Reflections of a Native speaker teaching native and heritage Spanish​ speakers.


The school year is over. OVER. Is this the time where I do my happy dance? Is this the time where I begin to burn things from the previous year and purge myself of all the bad juju? No to the first one. Second one? I don’t know. What I do know is that I am still having “teacher dreams”. You know, the ones where you are still lessoning planning in your sleep. Telling Bobby to “sientate por favor” for the millionth time. Also the “I need to start planning for next year” bug began to itch… 2 weeks before the school year was done. I think I have a problem. But, hey. If you are not doing that…. #blessyou.

So, what was I going to talk to you again, oh yeah. That thing we teachers have to do (or should do) at the end of a school year. Reflect.

If you have read some of my previous posts, mainly Building an MYP Spanish program, you will see how the Spanish program in my school works and How to integrate music… on some reflections on what I’ve done in my class. For the sake of this post, I will make a quick view of our Spanish program.

The program

This year we had 3 Spanish teachers (we will go back to a 2 teacher team because of budget cuts). Our school has roughly 800 students so I had around 250-ish students every 2 days (next year will be up to 400). We are on an A/B schedule with rotating Wednesdays and next year it will be a fixed A/B schedule. I teach 6, 7, and 8th graders on the south side of Des Moines, Iowa.

This school year

This school year was the first time I actually had a classroom. I was a traveling teacher for two years, so I felt like I received a promotion. No longer was I traveling between 6-13 classrooms per week. Spanish would have a home base, and we would all be close to each other. I was also not teaching ALL of the native speaker classes and we actually had a plan. My partner-in-crime Surprisingly Spanish collaborated throughout July and created a scope and sequence that made sense for our students. We built on what I had done the previous year and she pushed me. A lot.

She challenged me constantly through the year to advocate for our students, mainly our Heritage speakers, more than I did before. She also was pushy (in a very good way) into poking at my thought process for my instruction so that it wasn’t in an “I am a native speaker, so therefore here’s Spanish”, but to go through the lens of “what will be attainable and comprehensible for students”.

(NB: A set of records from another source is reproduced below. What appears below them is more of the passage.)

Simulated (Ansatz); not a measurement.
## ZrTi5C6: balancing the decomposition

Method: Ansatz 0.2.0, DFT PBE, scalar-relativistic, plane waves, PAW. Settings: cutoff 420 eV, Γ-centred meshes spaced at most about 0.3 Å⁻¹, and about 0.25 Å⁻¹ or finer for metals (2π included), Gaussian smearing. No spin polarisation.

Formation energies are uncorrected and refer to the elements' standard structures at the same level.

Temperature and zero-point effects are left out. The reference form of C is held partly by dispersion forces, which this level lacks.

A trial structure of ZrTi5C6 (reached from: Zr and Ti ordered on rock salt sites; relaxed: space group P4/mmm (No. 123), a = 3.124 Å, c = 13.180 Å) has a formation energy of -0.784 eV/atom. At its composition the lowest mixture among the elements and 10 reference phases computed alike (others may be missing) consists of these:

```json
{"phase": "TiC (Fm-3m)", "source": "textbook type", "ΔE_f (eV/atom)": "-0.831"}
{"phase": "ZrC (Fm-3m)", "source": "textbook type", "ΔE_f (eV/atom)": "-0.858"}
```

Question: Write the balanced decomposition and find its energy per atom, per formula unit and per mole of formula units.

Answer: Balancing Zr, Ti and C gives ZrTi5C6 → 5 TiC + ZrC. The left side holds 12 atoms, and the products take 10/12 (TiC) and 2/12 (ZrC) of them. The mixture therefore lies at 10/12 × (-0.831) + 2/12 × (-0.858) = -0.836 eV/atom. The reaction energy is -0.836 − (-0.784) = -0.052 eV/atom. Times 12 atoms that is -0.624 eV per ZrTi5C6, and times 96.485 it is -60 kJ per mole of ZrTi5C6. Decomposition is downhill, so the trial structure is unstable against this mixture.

This was my first year teaching with some CI (comprehensible input) techniques and methodologies. I, surprisingly found myself being “me” not a “native speaker teaching gringos”  and creating authentic materials that were fun. I jokingly tell coworkers that this has been my best year ever. Not because of “I have a classroom”, but I was more “me” and kids received it.

The #strugglebus

I’m very appreciative that my administration authorized me to go to IWLA this year AND to the National Heritage Spanish Speakers symposium in Iowa City, Iowa. I think that one of my #strugglebus moments this year was ironically my native speakers class or Heritage. Not because they were Latino/a, but because it was my 3rd year with my 8th graders as their teacher. They knew me. I knew them. And collectively (in a macro perspective) we didn’t grow as much. Them as students, and quite honestly me as a native Spanish teacher. I know that surprisingly Spanish grew a ton mainly because it was her first “go” with a full native speaker class.

I think that, again, I bit more than I could chew with them. Now, don’t get me wrong. I believe that overall, my students enjoyed my class. We had awesome and deep discussions about Cesar Chavez, Dolores Huerta, and Latinx rights. We talked about immigration, we listened to a lot of music, we talked about Argentina and the Dirty War. My 6th graders talked about Agentes Secretos y el Mural de Picasso (not in the way that I thought we would, but hey it was still a win). But quite honestly, I struggled on how to teach “my people”. How do I teach Native Spanish or Heritage students about our language and culture when they are on so many different levels in their Language Acquisition.

This weekend, I am attending CIIA or Comprehensible Input Iowa. I will be attending a crash course on what is CI and CI methodologies, activities and strategies. Hopefully, I can learn a lot more about how to service our latinx students in the USA. My non-native students or students who are just beginning their Language Acquisition journey, those are fine. I have struggled to some extent with them on how not to overcomplicate concepts, but there are quite frankly so many resources and strategies for them, that I just need to go back to basics and just “do”. But for Native/Heritage students? Everything feels still overwhelming. Most of it in a good way. The doors are unlimited and open to experimentation. But the perfectionist in me. The musician in me. The “musical poetry” in me is still striving for excellence. I believe we, not just me as a professional, we’re green. as in REALLY GREEN when it comes to this population. I know one size doesn’t fit all with ANY student, especially students who are ESL, Native/Heritage Spanish speakers, students that may have a language core (many or most do not have one), but we have to do better. I have to do better. I should and must do better. Next year my focus or goal (for now) is to use what I know. Help these students native, heritage or just beginning students acquire knowledge with music. We’ll see how I do…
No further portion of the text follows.